The true British Rose-Pink, a color from Brazil.

I have been working for a couple of weeks to produce a pigment which was one of the archetypical botanical pigments of the seventeenth- and eighteenth-century British color palette.  I don’t know if it is true, as others have claimed, that red is the first color in most languages—I mean after black and white.  But it was the first color to go down on Sterne’s motley emblem: red first, then (usually) green and yellow.  And its importance in early modern trade is matched by no other.  Red pigments were among the engines of transatlantic colonialism, certainly not more important than sweetness and gold, but the only hue which can be spoken in the same conversation.  A red called carmine, made from cochineal, was an export from central America critical to Spanish colonial exploitation after the first flush of specie was violently exhausted, and reds from Caesalpinia echinata—Paubrasilia or the Brazilwood tree—were harvested before anyone thought of Brazil as a place for sugar production.  What is more, a red called vermillion, made from mercuric sulfide, travelled the other way, as a trade good exchanged for furs and other goods extracted from the North American interior.

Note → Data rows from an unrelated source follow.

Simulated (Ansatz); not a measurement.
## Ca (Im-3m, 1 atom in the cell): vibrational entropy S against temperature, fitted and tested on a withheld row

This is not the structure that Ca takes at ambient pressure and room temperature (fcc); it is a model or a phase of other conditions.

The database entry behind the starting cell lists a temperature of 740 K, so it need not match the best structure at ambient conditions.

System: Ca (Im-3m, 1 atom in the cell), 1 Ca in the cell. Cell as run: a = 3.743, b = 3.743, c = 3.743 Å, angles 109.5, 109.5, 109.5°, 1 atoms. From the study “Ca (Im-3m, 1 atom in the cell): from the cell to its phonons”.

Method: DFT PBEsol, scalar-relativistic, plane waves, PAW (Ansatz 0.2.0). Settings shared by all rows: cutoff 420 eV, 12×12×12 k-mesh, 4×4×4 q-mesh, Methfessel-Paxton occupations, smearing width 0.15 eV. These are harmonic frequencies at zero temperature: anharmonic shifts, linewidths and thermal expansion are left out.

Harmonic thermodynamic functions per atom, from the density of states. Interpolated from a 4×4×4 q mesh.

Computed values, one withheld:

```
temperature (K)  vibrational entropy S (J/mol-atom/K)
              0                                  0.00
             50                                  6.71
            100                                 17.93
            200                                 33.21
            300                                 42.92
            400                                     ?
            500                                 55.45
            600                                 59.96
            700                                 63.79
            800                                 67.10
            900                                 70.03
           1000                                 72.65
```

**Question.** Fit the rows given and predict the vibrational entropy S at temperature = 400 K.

The red I have been laboring to recreate is a rough-and-ready red called rose-pink, a generic name for an everyday crimson pigment derived from brazilwood.  Pinks are not necessarily pink.  They can be any color– which is why this one is specified as “rose.”  Rather, a “pink” is a pseudo-lake, in which the tingeing particles of a dye, instead of being precipitated directly on a substrate, are deposited from solution onto a “white earthy body” like chalk.  Pinks can come in yellow, brown, green, blue– and occasionally light red.

The unprepossessing shavings from the heartwood of Caesalpinia Brasil, called “emberwood” for the fiery dye it can be made to render up.

Brazilwood has not much been used as timber or in the making of furniture; from the start, it has been used for color.  After being cut and sawn, the dense heartwood of Paubrasilia is a relatively unimpressive amber color, not unlike other dye-releasing heartwoods, like sandalwood, or Caribbean logwood (about which more below).  But as soon as it is boiled, brazilwood releases a deep crimson dye, of which the amber sawdust gives no hint.  The whole arrangement is fantastical, akin to a metamorphosis, and offers a good example of the sorts of quasi-natural chemical reactions that fascinated early-modern philosophical chemistry: a pile of amber shavings, boiled in clear water with alum (also clear), produces a colors not found in any reagent.  Explaining the emergence of new qualities was one of the first challenges of early modern atomic chemistry, like the “corpuscular” system of Robert Boyle, and the “emergent redness” of a certain botanical tea was one of his most important examples (something I have discussed elsewhere).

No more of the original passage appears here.